Entropy property of reaching maximum value with equiprobable outcomes says that the terms are used, among texts, with a relative constant frequency. This is an indicator supported by intertextual frequency on a text collection. Therefore, it would not be possible to apply the method on isolated texts or heterogeneous texts collections. We have seen, that the H method had very good performance, but the computation of the entropy for each term of the collection has a very high computational cost.

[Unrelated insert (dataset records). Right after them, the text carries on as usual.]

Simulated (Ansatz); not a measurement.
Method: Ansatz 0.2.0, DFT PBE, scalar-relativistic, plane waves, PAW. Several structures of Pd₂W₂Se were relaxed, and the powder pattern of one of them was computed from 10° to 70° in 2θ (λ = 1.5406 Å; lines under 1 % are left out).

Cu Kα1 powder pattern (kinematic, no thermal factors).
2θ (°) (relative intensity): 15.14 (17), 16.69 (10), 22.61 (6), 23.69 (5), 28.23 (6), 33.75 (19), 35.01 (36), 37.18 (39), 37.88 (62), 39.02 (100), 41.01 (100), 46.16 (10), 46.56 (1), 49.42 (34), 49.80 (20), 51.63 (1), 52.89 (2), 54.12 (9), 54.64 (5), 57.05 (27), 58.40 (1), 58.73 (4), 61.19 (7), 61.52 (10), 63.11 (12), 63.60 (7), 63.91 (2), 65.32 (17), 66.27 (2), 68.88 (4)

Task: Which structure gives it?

Conjecture, formuled in , established that terms with balanced use through the texts collection is a characteristic related with the Zipf's Law : minimum effort to write a text entails a moderate use on some words, which is revealed by entropy. When dealing with many texts, it may be interpreted as preserving the regularity of occurrence of such words, as if they were relevant because of their role in the texts as pivots. In fact, from the experiments carried out in this work, it was shown that TP enrichment performed in similar manner as the entropy method. Besides, in the experiment which joins entropy and TP, the most of the terms selected by entropy were also selected by TP (87.21%). Furthermore, just the 0.78% of the H-terms do not belong to the set provided by TP'. This fact is confirmed by comparing the TP' precision-recall curve with the H curve (Fig. 1). However, there is a high amount of TP'-terms (6,711) that do not belong to neither, the TP-term nor the H-term set, which introduce an unstable behaviour: good terms and noisy terms spreads relevant and non relevant texts throughout the totally retrieved result.
Up to now, we have tested the methods proposed in only one collection, but further investigations should consider other datasets in order to see if the given conclusions carry out in those as well.
A clear advantage of the methods presented in this paper are their unsupervised nature and language independence which makes them suitable for their use in a wide variety of NLP tasks.